Editor's Note:
Welcome to the “10 Candid Career Questions” series, introducing you to the infrastructure and PPP professionals who do the deals, analyze the data, and strategize on the next big thing. Each of them followed a different path into infra and/or PPP practice, and this series offers an inside look at their backgrounds, motivations, and choices. Each blogger receives the same 10 questions that tell their career story candidly and without jargon. We hope you will be surprised and inspired.
1. What was your first job?
My first job was as a project analyst for a Philippine boutique investment house.
2. What was your best job?
As the Executive Director of the Philippine’s PPP Center. Challenging, frustrating but very rewarding as it involved nation building.
3. What do your family members think you do all day at work?
Order people around. =)
4. What do you really do all day at work?
Identify problems (urgent and potential), and find ways to solve problems.
5. What do you wish you did all day at work?
Actually solve the problems.
6.What is your go-to industry website?
Anything related to infrastructure development and financing, especially PPPs; online newspapers; LinkedIn for industry news; Twitter to follow what’s going on in the Philippines.
7. What did the book that made the biggest impact on you professionally teach you?
Dream big, back it with actions to make it a reality. This advice is actually an amalgamation of all autobiographies of successful people that I’ve read, but it is nicely encapsulated in The Wisdom House by Rob Parsons.
8. What are you shocked to hear yourself say when you give advice to young professionals?
Go into government service.
9. What is the most rewarding thing you have experienced in the course of your Infrastructure and PPP practice?
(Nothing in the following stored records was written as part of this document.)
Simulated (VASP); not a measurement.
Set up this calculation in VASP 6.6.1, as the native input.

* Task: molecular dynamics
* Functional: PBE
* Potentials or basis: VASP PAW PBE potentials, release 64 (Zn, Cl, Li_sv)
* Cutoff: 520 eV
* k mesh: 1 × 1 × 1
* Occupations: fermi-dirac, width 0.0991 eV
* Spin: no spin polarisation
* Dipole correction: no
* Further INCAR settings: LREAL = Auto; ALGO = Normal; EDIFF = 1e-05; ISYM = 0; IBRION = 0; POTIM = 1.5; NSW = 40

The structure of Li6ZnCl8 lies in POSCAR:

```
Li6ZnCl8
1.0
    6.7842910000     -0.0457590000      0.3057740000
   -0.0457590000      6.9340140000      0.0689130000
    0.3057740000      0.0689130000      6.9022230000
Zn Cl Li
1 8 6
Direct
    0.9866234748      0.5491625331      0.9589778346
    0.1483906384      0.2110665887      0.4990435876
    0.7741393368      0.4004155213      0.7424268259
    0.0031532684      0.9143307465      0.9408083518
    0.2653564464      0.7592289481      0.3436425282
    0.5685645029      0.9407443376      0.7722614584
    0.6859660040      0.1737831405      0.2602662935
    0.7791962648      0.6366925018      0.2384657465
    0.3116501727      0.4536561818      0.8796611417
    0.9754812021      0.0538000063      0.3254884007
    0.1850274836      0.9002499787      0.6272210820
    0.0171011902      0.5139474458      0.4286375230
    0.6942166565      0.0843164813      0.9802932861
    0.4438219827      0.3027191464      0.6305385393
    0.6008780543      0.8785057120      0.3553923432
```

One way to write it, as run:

The look of gratefulness and amazement from teachers and students when we handed over to them finished classrooms with furniture that were delivered via a PPP. In the Philippines, which is a developing country, the general public’s expectations from government infrastructure is so low, they equate free service with poor quality.
10. In what ways do you think the Infrastructure and PPP area you work in will look different in 10 years?
More people, especially the general public, would be more conversant and familiar with PPP-delivered projects.